‘Dissecting a poem robs it of its beauty’

Urdu's unique contemporary poet Afzal Ahmad Syed talks to Ali Madeeh Hashmi about reconciling the friction between creativity and making a living, the poets he considers great and what we can learn from insects

‘Dissecting a poem robs it of its beauty’
Afzal Ahmad Syed (born 1946 in Ghazipur, India), attained renown in the 1980s with two critically acclaimed works: A collection of modern nazm titled “Chini hui tareekh” (An Arrogated Past, 1984), and a second collection in the classical ghazal genre titled “Khema-e Siyaah” (The Dark Pavilion, 1988). His two subsequent ‘nazm’ works “Do zabanoN maiN saza-e maut” (Death Sentence in Two Languages, 1990), and “Rococo aur doosri duniyaiN” (Rococo and Other Worlds, 2000) cemented his reputation as an important figure in Urdu poetry.

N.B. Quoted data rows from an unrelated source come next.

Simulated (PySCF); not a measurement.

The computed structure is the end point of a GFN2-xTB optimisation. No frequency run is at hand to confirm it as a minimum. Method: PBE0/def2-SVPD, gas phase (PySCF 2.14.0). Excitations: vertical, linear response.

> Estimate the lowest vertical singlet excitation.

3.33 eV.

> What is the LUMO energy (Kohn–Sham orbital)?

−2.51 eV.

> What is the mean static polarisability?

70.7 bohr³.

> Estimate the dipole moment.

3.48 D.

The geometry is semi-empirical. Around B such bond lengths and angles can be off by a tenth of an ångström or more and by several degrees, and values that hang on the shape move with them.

Syed’s nazms employ stark imagery and a “majestic diction” that recalls the finest works of the Urdu classical masters. His poetic sensibilities were shaped by two traumatic events in his youth: the violent separation of East Pakistan and its emergence as Bangladesh in 1971; and, later, the Lebanese Civil War in 1976 while he was a student at the American University of Beirut. In the 1990s, the attempts to divide Pakistani society along ethnic lines, brutality, state-sponsored terrorism and cultural erosion that has plagued his home city of Karachi since the 1990s became the new subjects of Syed’s poetry.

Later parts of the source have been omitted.